Heinz – An Emerging Market Food Leader
Heinz (HNZ) had an Analyst Day on Thursday last week with about four hours of management presentations and Q&A posted on the investor relations section of the Heinz website. This presentation is a wonderful way to understand the Heinz business model and appreciate the strategic vision of the company. Heinz stock had a relatively strong run hitting new all-time highs around $55. Post-results, the shares have pulled back based on fears relating to the extent of reinvestment into restructuring projects, weakness in the frozen entrée category, exposure to Europe, and a near-term reduction in sales expectations as the company is being hit by foreign exchange and focusing on some low hanging fruit margin opportunities.
Despite the concerns, Heinz is very well positioned strategically with a number of positives within the US listed food space. Here are the emerging market related strengths:
- Heinz has acquired and organically grown food businesses in the largest emerging markets including: China, Brazil, Russia, India and Indonesia.
- Heinz over-indexes to emerging markets with 21% of sales coming from this region and near-term visibility to get to 25% of sales.
- Heinz margins are held back in EM through reinvestment but are set to expand over the next number of years.
- Heinz offers a number of categories in emerging markets (not just ketchup) including a variety of sauces, canned foods and infant nutrition.

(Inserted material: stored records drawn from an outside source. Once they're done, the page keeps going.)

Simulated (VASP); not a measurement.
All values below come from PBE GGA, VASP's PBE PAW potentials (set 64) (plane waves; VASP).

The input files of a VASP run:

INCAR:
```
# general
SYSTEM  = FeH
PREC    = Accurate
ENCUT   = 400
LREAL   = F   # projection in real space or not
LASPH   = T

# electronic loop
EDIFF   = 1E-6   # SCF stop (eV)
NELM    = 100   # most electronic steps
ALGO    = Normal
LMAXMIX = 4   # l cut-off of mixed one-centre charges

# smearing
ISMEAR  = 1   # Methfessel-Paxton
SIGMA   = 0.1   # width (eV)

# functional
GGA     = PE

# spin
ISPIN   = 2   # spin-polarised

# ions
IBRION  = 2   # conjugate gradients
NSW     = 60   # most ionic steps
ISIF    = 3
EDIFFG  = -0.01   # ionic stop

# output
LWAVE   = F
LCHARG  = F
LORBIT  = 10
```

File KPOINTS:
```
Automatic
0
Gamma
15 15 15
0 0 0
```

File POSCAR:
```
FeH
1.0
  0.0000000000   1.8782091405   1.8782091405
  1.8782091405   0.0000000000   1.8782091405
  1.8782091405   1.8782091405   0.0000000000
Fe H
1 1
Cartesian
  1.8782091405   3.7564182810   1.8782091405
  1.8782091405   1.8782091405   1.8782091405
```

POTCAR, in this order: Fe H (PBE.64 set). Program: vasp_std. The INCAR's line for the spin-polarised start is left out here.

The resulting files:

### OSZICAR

In the developed markets Heinz also has some strengths which translate well financially:
- A dominant position within the food service industry
- Stable cash flow generation from high replenishment products
- The ability to pay consistently growing dividends from the cash flows
Heinz is implementing productivity and efficiency programs a couple of years behind other global food peers. This is both a disadvantage and an opportunity. The opportunity comes from the ability to have some high visibility margin gains through productivity initiatives which have been tested and trialed at other companies. Heinz calls the initiatives in this area: “Project Keystone”. Heinz has also been hit by commodity cost inflation over the past year so there should be decent ability to grow gross margins going forward.
Heinz is a company which is growing both earnings and cash flow in steady fashion which has enabled the ability to pay a high dividend. The dividend yield is very close to 4% today (3.89% over the weekend) and the forward P/E is about 15x. With the company exhibiting steady growth and the stock relatively flat, the value in the shares has improved over the past year. During this time, Heinz has also grown the emerging market business in outsized fashion. Last year, organic growth for the emerging market segment was 16.4%. Many emerging market only food companies have P/E multiples in the high 20s or 30s. With Heinz growing this exposure to 25% of sales soon, the stock is a nice backdoor way to participate in emerging market consumption growth while being invested in a low volatility and low beta stock which pays a healthy dividend. The stock price just needs to appreciate by 6% a year to generate a 10% total return. Heinz is positioned to be a winner over the longer-term.